Ashburton (now and then)

Work was slack and Hubby appeared home at lunchtime on a Tuesday.  We had to go to Ashburton to sort out some boring banking business. My EFTPOS card would not work.  So we parked by the railway track and strolled over to the blue plush premises of the Bank of New Zealand. What a pleasure to conduct banking with such a helpful and pleasant cashier rather than faff about unsuccessfully online. There is nothing like a BNZ cashier who tells you that they will sort everything out NOW! And then they do.

With time on our hands we wandered along to the Ashburton Heritage Centre, a smart new building which has replaced the small rooms that used to house the museum. Good job! We were greeted in a charmingly smiley way and directed to a section of the ground floor full of history. Colonial history. The stories were of indomitable Pakeha (British Europeans) who set up small settlements and Stations during the 1850s and then travelled down from Christchurch to the “runs”. The Māori tended to pass through using a coastal route. The Canterbury Plains were arid and difficult for travel. The area only achieved its famous patchwork of farm fields after major irrigation works in the twentieth century. Undeterred, as they usually were, the early settlers arrived.

The main obstacle to settlement was the great Rakaia and Hakatere (Ashburton) rivers. Because of their wide braided nature (the Rakaia is 2km width in some places), and their erratic flow as they bring water down from the mountains, they could not easily support a ferry or a bridge. Horse drawn vehicles struggled to cope with the crossing. People were having to ford the rivers in bullock carts. But in 1858 William Turpin managed to set up a ferry service across the Ashburton river, and he opened a hotel of sorts.

Rakaia River from the air

The railway arrived in 1874. There were long bridges, a new hotel, and suddenly the population grew from 50 to 500. People brought their tea sets, sewing kits and piano stools. We looked at the pictures of haggard bearded men and tight lipped women in stays, admired the glass cases full of their precious belongings, and marvelled at the audacity of setting up a fire service with just a few buckets.

One of the early residents was a lady called Clara, born in Norfolk to a sailor father. The family emigrated in 1875 when Clara was eighteen, and they settled in Ashburton. She married a fellow Methodist called William Lill and they had eleven children. She was President of the Women’s Christian Temperance Union for over 20 years, and signed the local petition for women’s franchise. The Union realised that unless women could vote, alcoholic prohibition would never be passed by the government. Sheep and cattle drovers were well known for laying all their wages on the bar and drinking until the money was gone. The women were angry!

Clara from Norfolk

In 1893 New Zealand became the first self governing country to give women the right to vote in parliamentary elections, and this was a direct result of the massive grassroots petitions coordinated by Kate Shepherd and signed by the many “Claras” throughout the country.

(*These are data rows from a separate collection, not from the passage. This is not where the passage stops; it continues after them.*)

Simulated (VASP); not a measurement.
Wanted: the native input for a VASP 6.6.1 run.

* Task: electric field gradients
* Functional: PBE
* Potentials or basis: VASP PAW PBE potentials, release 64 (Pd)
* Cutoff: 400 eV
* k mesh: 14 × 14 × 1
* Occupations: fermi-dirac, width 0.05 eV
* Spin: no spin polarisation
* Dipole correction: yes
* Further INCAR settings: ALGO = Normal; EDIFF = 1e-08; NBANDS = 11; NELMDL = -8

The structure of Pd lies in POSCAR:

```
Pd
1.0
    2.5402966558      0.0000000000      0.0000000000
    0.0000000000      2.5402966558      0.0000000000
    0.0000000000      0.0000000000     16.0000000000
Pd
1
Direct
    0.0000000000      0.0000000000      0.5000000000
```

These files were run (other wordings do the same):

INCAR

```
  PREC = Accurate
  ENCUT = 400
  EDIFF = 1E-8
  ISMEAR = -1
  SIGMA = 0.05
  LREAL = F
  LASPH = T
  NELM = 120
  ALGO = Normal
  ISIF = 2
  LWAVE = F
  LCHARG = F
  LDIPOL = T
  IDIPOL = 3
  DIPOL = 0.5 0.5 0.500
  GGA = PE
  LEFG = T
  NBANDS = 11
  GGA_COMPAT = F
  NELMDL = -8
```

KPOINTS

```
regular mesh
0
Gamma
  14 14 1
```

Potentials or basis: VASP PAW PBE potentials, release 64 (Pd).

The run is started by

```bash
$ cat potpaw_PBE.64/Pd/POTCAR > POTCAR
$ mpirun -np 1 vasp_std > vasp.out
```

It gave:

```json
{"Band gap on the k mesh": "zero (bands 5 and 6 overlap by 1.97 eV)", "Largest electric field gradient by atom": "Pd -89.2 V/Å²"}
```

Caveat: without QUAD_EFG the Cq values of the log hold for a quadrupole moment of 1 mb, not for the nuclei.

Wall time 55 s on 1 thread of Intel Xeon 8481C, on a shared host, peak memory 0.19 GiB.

We left the stories of the past and climbed the stairs to the art gallery.  Here the balance was redressed with giant photographs of half naked Māori displaying their body tattoos.

A bit of an anti climax then to finish our trip with a visit to The Warehouse to buy our own little works of art – a set of penguin shaped lunchbox cool blocks! That’s civilisation for you. I wonder if they will be in a museum one day?